(Nuku’alofa) Canadian company The Metals Company announced Monday night that it will launch a deep-sea mining project in the South Pacific in 2026, while pledging to overcome criticism that has marred the environmentally controversial project.
“If all goes to plan, we’re still talking about 2026,” its chief executive Gerard Barron said on the sidelines of the Pacific Islands Forum summit in Tonga.
Through a subsidiary backed by the tiny island nation of Nauru, The Metals Company hopes to open a vast offshore economic zone to harvest polymetallic rocks, also known as nodules, from the seabed.
Initial trials are already underway, and The Metals Company said it would submit its plans to the international regulator early next year.
The nodules are loaded with manganese, copper, cobalt or nickel, metals used in the manufacture of electric vehicle batteries.
These are mineral formations that develop with the help of microbes over millions of years, particularly around cores of organic matter such as a shark tooth or whale bones.
Along with Nauru, Tonga and the Cook Islands are at the forefront of the exploitation of polymetallic nodules, unlike Palau, Fiji and Samoa, which are opposed and insist that environmental issues be studied before projects begin.
A scientific study, partly funded by The Metals Company and published in early 2024, demonstrates that nodule mining can potentially disrupt the carbon cycle.
But Mr Barron dismisses the findings as “misleading”.

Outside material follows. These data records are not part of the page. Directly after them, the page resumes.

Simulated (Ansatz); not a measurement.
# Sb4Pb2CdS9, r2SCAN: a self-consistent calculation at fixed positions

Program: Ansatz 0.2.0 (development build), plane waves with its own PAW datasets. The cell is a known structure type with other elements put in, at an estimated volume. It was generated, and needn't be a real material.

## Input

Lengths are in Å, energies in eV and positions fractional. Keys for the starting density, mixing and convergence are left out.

Nauru, which has 12,500 inhabitants in an area of approximately 20 km2claims a mining exploration area of more than 70,000 km2 in an area called the Clarion-Clipperton fracture zone.
In the past, phosphate mining made Nauru one of the richest countries in the world in terms of GDP per capita. But that windfall has dried up, leaving the island with a barren, hollowed-out landscape.